AFGHANISTAN (voa) – A top member of Afghanistan’s ousted Taleban regime has been reported killed in a U.S. bombing raid.
Afghanistan’s deputy intelligence chief Abdullah Tawheedi told CNN Wednesday that Qari Ahmadullah, the head of Taleban intelligence, was killed in eastern Afghanistan in the past two or three days.
He said the fugitive Taleban officer had been in the home of Taleban commander Mullah Taha when the house was hit by U.S. bombs. He said several others were killed in the attack, but said Mullah Taha escaped injury and remains at large.
Meanwhile, Afghan interim government and military officials say negotiations are under way in southern Afghanistan for the surrender of Taleban leader Mullah Mohammad Omar.
Western news reports quote officials as saying the fugitive cleric is thought to be holed up with about 1,500 Taleban and al-Qaida terrorist fighters near the town of Baghran 160 kilometers northwest of Kandahar.
An anti-Taleban commander is quoted by the Associated Press as saying military leaders have been negotiating for several days with Baghran’s Grand Council of tribal leaders for Mullah Omar’s surrender. Since 1996, the mullah has provided refuge to Osama bin Laden, the reputed mastermind of the September 11th terrorist attacks on the United States.

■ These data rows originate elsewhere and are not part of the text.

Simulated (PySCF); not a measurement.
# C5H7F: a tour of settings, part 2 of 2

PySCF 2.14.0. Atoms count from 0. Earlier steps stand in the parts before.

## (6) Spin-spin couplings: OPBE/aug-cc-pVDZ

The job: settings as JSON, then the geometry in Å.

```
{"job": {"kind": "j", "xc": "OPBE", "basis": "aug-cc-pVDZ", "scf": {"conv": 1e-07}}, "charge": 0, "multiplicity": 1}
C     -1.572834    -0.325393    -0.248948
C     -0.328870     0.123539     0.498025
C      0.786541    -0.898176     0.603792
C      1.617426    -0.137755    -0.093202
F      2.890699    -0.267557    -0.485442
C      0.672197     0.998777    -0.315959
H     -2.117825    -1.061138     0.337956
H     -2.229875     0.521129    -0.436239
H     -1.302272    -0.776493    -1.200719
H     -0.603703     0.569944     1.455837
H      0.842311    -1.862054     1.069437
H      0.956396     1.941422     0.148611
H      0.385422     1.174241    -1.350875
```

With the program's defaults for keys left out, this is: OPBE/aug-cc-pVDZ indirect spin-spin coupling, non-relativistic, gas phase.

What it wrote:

Meanwhile, a team of officers from countries contributing peacekeeping troops for Afghanistan has arrived in Kabul to prepare for the U.N.-mandated international force.
The advance team of at least 20 officers from a dozen or more countries arrived in the Afghan capital early Wednesday. The group is to survey conditions for the peacekeeping force of some 4,500 troops that will operate initially under the command of a senior British military officer.